ChildAgentEval measures AI agents against child cognitive milestones
Researchers introduce ChildAgentEval, the first psychometric benchmark that measures how AI agents stack up against age-specific human cognitive milestones from the Wechsler Intelligence Scale for Children.

ChildAgentEval is a psychometrically grounded interactive benchmark that tests multimodal large language model–based agents against the Wechsler Intelligence Scale for Children (WISC). The benchmark exposes where current AI agents fail at foundational tasks that children routinely solve, offering the first systematic comparison of agent reasoning performance to age-specific human developmental stages.

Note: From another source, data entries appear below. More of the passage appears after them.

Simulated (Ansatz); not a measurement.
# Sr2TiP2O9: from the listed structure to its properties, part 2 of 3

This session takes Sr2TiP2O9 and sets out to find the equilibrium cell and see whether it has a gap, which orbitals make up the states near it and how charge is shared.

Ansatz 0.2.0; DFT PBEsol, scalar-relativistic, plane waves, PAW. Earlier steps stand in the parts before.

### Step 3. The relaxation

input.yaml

Despite advances in multimodal reasoning and tool integration, state-of-the-art AI agents still struggle with simple tasks that a child can handle with ease. ChildAgentEval frames the problem as cognitive age alignment — whether an agent's reasoning matches the expected performance of a human at a given developmental stage. By anchoring evaluation to WISC, the benchmark provides a concrete developmental yardstick rather than abstract capability claims.
The work, authored by Yifan Shen, Jiawen Zhang, Jian Xu, Junho Kim, Ismini Lourentzou, and Xu Cao, arrived on HuggingFace Papers on May 19, 2026. Results reveal that current MLLM-based agents cannot consistently simulate age-specific cognitive behavior — the first benchmark to apply psychometric grounding to interactive agent evaluation.